I am writing as a deeply concerned community member and as someone who has spent years witnessing the real consequences of preventable head injuries. My professional background includes work as a paramedic, a Sergeant with the Sheriff’s Department, and a Detective Sergeant with the Coroner’s Bureau. I have personally provided prehospital care and investigated fatal incidents involving head trauma — many involving young people, bicycles, and motorized recreational vehicles. It must be strongly emphasized that many of these fatal injuries occurred at low speeds.
What I am seeing more frequently in our neighborhoods is alarming: children and teens riding high-speed electric bikes, electric scooters, and small motorized cycles without helmets, with helmets unstrapped, or wearing them incorrectly. Many of these devices are capable of speeds comparable to moving traffic, yet they are often treated as toys rather than powerful motorized vehicles with serious injury potential.

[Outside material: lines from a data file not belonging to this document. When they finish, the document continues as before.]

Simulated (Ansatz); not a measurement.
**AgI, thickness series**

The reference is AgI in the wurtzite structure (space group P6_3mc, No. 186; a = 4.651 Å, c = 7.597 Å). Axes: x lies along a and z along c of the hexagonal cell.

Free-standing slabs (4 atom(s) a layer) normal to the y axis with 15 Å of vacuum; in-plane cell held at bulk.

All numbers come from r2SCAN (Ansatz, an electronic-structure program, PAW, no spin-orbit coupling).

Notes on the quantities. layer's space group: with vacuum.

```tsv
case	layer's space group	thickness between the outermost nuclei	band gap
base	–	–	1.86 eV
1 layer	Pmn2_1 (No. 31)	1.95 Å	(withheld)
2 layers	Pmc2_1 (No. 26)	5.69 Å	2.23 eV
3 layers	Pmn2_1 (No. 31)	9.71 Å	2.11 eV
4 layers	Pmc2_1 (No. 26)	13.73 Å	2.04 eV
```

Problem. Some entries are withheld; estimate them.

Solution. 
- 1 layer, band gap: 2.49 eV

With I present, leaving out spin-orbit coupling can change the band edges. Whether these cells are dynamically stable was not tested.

Parents must understand that a fatal head injury does not require a dramatic crash or extreme speed. I have personally seen deaths occur from simple falls, low-speed impacts, or brief loss of balance when a rider’s head strikes pavement, a curb, or a fixed object. The human skull and brain are not designed to absorb sudden impact. One uncontrolled fall can permanently alter — or end — a life in seconds.
Helmets only provide protection when they are properly fitted and securely fastened. A loose or unbuckled helmet offers little to no protection. Allowing a child to ride without proper helmet use is not a minor oversight — it is a serious safety failure.
More importantly, parents are responsible for the type of equipment their child is allowed to operate and the speed at which it is used. Many electric bikes and scooters marketed to families have power, acceleration, and top speeds far beyond what a child or young teen can safely manage. Parents must educate themselves about the true capabilities of these machines before purchasing or allowing their use. A child does not possess the judgment, reaction time, or physical control to safely operate high-powered motorized equipment without close supervision and firm limits.
If a device is capable of traveling at traffic-level speeds or accelerating faster than a child can safely control, it should be treated with the same seriousness as any motorized vehicle — including age appropriateness, maturity assessment, helmet enforcement, speed restriction, training, and supervision. Handing a child a high-speed electric vehicle without these safeguards places that child at unacceptable risk.
This is not about fear — it is about informed parenting, responsibility, and prevention. Parents must actively educate themselves, set firm safety rules, enforce helmet compliance every ride, limit speed and riding areas, and ensure the equipment matches the child’s age and ability. Preventable injuries are not accidents — they are failures of preparation and oversight.
I urge parents to take this responsibility seriously. I have stood beside too many grieving families who believed, “It wouldn’t happen to us.” Once a head injury occurs, there is no rewind button.
Protect your children. Strap the helmet. Control the speed. Choose age-appropriate equipment. Supervise every ride. A life may depend on it.